Do you ever think about how much your data costs? I wonder how many DBAs and software architects consider the hidden costs of data when cool trends such as big data or fun phases such as "disk is cheap" are bandied about.
I've been in the database field for more than 20 years and for most of that time the projects that I worked on didn't place a great premium on reducing the amount of data that an application stored. In some ways, the amount of data that was practical to store in a typical server that a company could afford tended to limit the amount of data that could be stored. I think that many designs somehow accounted for the amount of data that could be stored without really even thinking about it in a very deliberate way during the design period. But today, when you can buy a laptop from Costco with a 1TB drive for much less than $1,000, I wonder how many companies are thinking big data when perhaps they don't really need to.
Evaluating Disk Space Needs
Before I go much further, I'd like to say, "Please hold the hate mail." I'm not a luddite who doesn't understand the importance of data to a business. I get that modern business-oriented computing architectures are increasingly becoming data centric. I love that. But I do wonder if we might be entering a period in which some businesses are storing more data than their business needs dictate.

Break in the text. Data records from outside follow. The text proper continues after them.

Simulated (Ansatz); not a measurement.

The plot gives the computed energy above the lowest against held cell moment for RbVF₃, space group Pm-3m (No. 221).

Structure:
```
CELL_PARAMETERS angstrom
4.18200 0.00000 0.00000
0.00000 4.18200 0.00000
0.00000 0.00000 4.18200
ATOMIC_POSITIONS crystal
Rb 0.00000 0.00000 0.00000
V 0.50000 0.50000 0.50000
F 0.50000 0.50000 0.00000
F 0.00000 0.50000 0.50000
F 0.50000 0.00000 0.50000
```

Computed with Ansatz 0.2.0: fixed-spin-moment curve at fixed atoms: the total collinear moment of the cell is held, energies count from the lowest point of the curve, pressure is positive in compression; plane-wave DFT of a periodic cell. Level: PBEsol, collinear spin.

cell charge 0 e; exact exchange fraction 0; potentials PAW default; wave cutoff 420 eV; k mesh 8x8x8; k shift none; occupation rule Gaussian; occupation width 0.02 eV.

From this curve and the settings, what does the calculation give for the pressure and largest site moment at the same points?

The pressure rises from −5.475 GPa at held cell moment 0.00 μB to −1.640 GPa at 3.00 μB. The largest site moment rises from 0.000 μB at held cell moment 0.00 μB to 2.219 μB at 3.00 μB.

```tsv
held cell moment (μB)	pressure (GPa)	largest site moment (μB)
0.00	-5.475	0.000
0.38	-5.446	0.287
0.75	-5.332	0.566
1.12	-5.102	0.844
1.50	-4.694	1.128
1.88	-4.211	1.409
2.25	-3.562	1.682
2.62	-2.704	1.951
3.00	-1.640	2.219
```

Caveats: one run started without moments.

I've recently been involved in a system that has a total data size in the 1.5TB range. We recently realized that close to two-thirds of that data is seldom used. I'd like to say that it's never used except I try to avoid saying 'never,' or 'always.' But design characteristics of the system have led to a situation in which the system needs to be built to support very high I/O rates against the full 1.5TB. I don't want to go into specifics, but it hasn't been cheap to achieve this in terms of hardware and services. I can't quite put my finger on it, but somehow I'm just not sure this would have happened in quite the same way five or more years ago when 1.5TB for a small company was a lot of disk space.
Overbuilt Database Systems
Tom LaRock, a SQL Server MVP, has been doing a great series on SQL Azure over the past few months. (Follow LaRock on Twitter: @SQLRockStar.) and several of his blog postings on Azure pricing peaked my interest. He was showing how you could figure out how much the data in your SQL Azure database was costing you per megabyte. I don't think most DBAs of our generation are trained to think this way. Embarrassingly, I certainly haven’t thought this way much over the years. Now, I'm probably more focused on running a business than I am on hard-core technology issues. Perhaps this is why LaRock's blog struck my fancy. As I was reading his posts, it occurred to me that I would have made many different decisions over the years if I had been spending my own money when I was architecting systems rather than accepting the grossly over simplified mantras of "disk is cheap" and "memory is cheap."
Big data is great. But I wonder how many businesses are falling into the trap of building much more than they need? I don't have much research to support this line of thinking; however, I can't help but wonder if this isn't a pervasive problem in today's database systems.
What do you think?